Do you have the pickguard off? If so are the wires still soldered from the pickguard to the tremolo claw and to the output jack? You have to have it grounded to the trem claw and the hot has to go to the output jack for this to work right.
Also, do you use soldering flux? This greatly helps. You brush some paste flux on the intended solder point after roughing up the site slightly, then place the wires at the site to be soldered to. You want the wires at the bottom of the solder pile. The solder pile should be kept to a minimum. brush on some paste flux as you got to speed up the soldering process. You should heat up the soldering site and wires adequately so that when you touch the solder wire to the wires, the wires draw the solder into the strands; rather than pileing the solder on top of cool wires. The soldering flux will greatly help to get a good solder joint. I always use solder that contains LEAD, and I use thin solder wire, about one half a mm in diameter, maybe a little thicker. I get it at Radio Shack, one of the only places carrying leaded solder.
At the switch you want your solder sites to be independent of other solder sites, with none of the solder joints touching, even slightly, other solder joints; except at the central solder joint where all the grounds are soldered together in one solder joint.
Finished solder joints should be shiny and not be huge piles of solder heaped on top of other piles. Use only enough solder to get a good joint and start with a good and hot solder site before applying solder to the wires and site. Don't heat the solder wire and expect it to drop onto the wires and solder site and hold the wire there. Heat the site first and draw in the solder when you apply the solder to the site, not to the soldering iron tip. Watch that your soldering iron doesn't melt the insulation off surrounding wires, get them out of the way even if you have to tie them off. Don't use a soldering gun, use a soldering pencil or a soldering iron. I have a twenty five watt one and a bigger fourty watt one for quickly heating up soldering sites, then I use the small one to get in there with precision.
Try to use these principles even when you solder in the old pickups.
When you put on the Neovins did you ever put the pickguard on the guitar and tune up the strings and listen to how it sounded in place? All the wires have to be connected and you won't know how it will sound if you don't pluck a string over the pickup.
Hope this gives you some ideas. I've had to resolder pickups myself to get the joints right and the connections right. Sometimes it can be difficult, especially when the replacement pickups are not wired like the old ones.
I personally would try not soldering to the switch box and the note in the instructions about soldering the silver shielding to a separate ground from the black ones would encourage me to solder them to a different pot or something other than the common ground where all the black wires are grounded.
Also I would not hesitate to email GFS for further assistance, even though it might be weak assistance, if any. Seymour Duncan, no affln., has a technical support guy you can call on the phone, just as an example of superior customer service provided by a premium pickup maker.
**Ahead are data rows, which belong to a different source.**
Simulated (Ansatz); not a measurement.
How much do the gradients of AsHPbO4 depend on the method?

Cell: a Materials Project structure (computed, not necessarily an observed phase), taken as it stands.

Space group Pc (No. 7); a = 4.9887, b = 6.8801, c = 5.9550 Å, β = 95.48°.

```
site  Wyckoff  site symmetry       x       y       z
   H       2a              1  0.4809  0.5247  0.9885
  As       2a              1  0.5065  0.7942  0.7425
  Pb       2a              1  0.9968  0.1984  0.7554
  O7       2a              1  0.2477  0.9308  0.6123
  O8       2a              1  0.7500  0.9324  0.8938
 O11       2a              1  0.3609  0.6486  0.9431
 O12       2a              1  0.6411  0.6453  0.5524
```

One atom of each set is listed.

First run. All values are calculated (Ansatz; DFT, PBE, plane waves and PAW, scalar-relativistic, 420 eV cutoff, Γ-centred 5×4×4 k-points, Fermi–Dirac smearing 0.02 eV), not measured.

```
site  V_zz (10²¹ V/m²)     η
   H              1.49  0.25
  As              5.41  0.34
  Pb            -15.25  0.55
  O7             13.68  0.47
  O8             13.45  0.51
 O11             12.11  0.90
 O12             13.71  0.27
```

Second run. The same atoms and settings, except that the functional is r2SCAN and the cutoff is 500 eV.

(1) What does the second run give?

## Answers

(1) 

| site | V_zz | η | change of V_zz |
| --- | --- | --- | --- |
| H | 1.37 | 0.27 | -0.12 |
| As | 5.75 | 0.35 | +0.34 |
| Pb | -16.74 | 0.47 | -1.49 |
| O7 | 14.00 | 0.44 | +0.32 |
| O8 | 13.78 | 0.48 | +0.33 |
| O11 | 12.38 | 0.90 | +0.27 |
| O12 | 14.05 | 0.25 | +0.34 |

I would agree that you need to work on your soldering skills so that you can get good solder joints. Using paste soldering flux will GREATLY simplify getting a good solder joint for a beginner or even an old timer having difficulty. If the solder wants to roll off of the solder site, you need soldering flux brushed on there to burn off the impurities and make the solder joint a place where the solder can adhere without needing to roll off.